IT HAS BEEN said that “the economy is a wholly owned subsidiary of ecology,” but the economic paradigm which is now sweeping the world operates as if it were the other way around. Governments, industries and businesses, north and south, east and west, apart from a few enlightened exceptions such as in Bhutan, believe that the economy comes first; that with economic growth it is possible to manage ecology and clean up the environment. This particular paradigm is at the root of the climate crisis.
The words ‘ecology’ and ‘economy’ come from the same Greek root, oikos, which means ‘home’. Home is always a place of deep and intricate relationships based on mutuality, reciprocity and co-operation. Logos means ‘knowledge’ and nomos means ‘management’. So ecology is knowledge of the home and economy is management of the home.
If we don’t know our home we cannot manage it, so ecology must come first. If there is no Earth wellbeing there can be no human wellbeing. If there is no healthy Earth community there can be no healthy human community. If there is no ecological capital then there can be no financial capital. Financial capital is only an idea, a human device to make the exchange of goods and services easier – finance is basically a figure on a balance sheet. The real capital is the Earth itself. As E. F. Schumacher said, “Nature is our true capital.”

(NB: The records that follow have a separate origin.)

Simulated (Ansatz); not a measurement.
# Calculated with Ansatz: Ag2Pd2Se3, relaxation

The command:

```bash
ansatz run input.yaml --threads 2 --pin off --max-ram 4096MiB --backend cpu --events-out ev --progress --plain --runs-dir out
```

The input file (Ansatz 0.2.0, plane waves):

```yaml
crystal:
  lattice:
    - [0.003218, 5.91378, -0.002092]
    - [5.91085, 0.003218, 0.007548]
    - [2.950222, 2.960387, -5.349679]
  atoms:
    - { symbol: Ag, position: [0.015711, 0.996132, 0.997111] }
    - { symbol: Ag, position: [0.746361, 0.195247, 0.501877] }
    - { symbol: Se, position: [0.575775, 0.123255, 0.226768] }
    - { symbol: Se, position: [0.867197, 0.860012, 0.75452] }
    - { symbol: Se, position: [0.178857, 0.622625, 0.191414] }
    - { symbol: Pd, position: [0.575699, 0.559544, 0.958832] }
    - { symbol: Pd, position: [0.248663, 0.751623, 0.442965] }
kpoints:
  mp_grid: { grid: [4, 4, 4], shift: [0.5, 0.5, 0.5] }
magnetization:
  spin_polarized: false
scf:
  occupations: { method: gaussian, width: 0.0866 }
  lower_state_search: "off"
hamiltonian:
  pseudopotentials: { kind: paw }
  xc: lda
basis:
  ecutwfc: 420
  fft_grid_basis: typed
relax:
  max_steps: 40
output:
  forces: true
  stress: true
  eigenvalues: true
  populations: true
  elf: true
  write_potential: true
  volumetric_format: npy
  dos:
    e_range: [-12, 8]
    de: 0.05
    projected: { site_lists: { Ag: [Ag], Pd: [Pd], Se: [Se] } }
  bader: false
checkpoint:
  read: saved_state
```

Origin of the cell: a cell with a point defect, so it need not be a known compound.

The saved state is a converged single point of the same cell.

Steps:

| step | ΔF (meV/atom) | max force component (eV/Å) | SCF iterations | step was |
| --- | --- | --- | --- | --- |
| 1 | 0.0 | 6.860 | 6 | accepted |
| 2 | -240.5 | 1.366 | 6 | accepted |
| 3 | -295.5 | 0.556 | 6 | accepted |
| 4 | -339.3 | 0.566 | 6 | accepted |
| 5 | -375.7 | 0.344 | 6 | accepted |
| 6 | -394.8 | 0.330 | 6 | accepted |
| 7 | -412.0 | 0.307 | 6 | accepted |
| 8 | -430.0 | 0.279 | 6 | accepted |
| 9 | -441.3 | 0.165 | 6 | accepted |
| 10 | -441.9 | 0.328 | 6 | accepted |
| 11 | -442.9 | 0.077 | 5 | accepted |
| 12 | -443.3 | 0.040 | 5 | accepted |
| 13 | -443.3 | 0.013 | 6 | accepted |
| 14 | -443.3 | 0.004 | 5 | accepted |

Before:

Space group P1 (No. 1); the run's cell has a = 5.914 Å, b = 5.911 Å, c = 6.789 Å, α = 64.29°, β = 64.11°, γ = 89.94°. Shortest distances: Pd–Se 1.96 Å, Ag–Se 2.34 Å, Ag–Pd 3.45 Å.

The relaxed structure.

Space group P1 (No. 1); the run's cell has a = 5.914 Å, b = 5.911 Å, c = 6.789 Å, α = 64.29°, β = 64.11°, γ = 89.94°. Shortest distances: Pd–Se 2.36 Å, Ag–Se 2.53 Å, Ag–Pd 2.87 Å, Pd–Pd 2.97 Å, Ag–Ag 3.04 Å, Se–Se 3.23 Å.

If the economy is growing but ecology is shrinking then such economic growth is dangerously unsustainable. Growing the economy at the expense of ecology is the fundamental cause of global warming. If we want a sustainable future, if we want to solve the problem of climate change, our first and foremost responsibility is to protect and maintain ecosystems such as the biodiverse rainforests and to promote ecological farming.
Unfortunately the present economic paradigm has turned reality upside down. Economists, industrialists, bankers and financiers believe that money is wealth and nature is there to be transformed into figures on a balance sheet. What does it matter if the forests have gone and the biosphere is polluted? As long as we have money, we can fix these problems one way or another. But money is not wealth; it is only a way of measuring human activities or the transactions of goods and services.
It is only in the past few hundred years that we have become so entangled with the system of money that we cannot imagine our existence without it. However, before the industrial revolution most societies, cultures and communities lived without banks, building societies, hedge funds and stocks and shares. But now money has become so central to our lives that nature has been turned into a commodity which can be bought and sold with money.
Moreover, 80–90% of the money swirling around the world, day and night moving from one account to another at the press of a button, has little connection to land, labour or goods; it is simply money chasing more money.
There is nothing wrong with the idea of money in itself – it is a wonderful invention. It can make life very easy and convenient as long as it serves the Earth community as well as the human community. But when humans and natural resources are sacrificed to the economy, then the balance of ecology and economy is destroyed.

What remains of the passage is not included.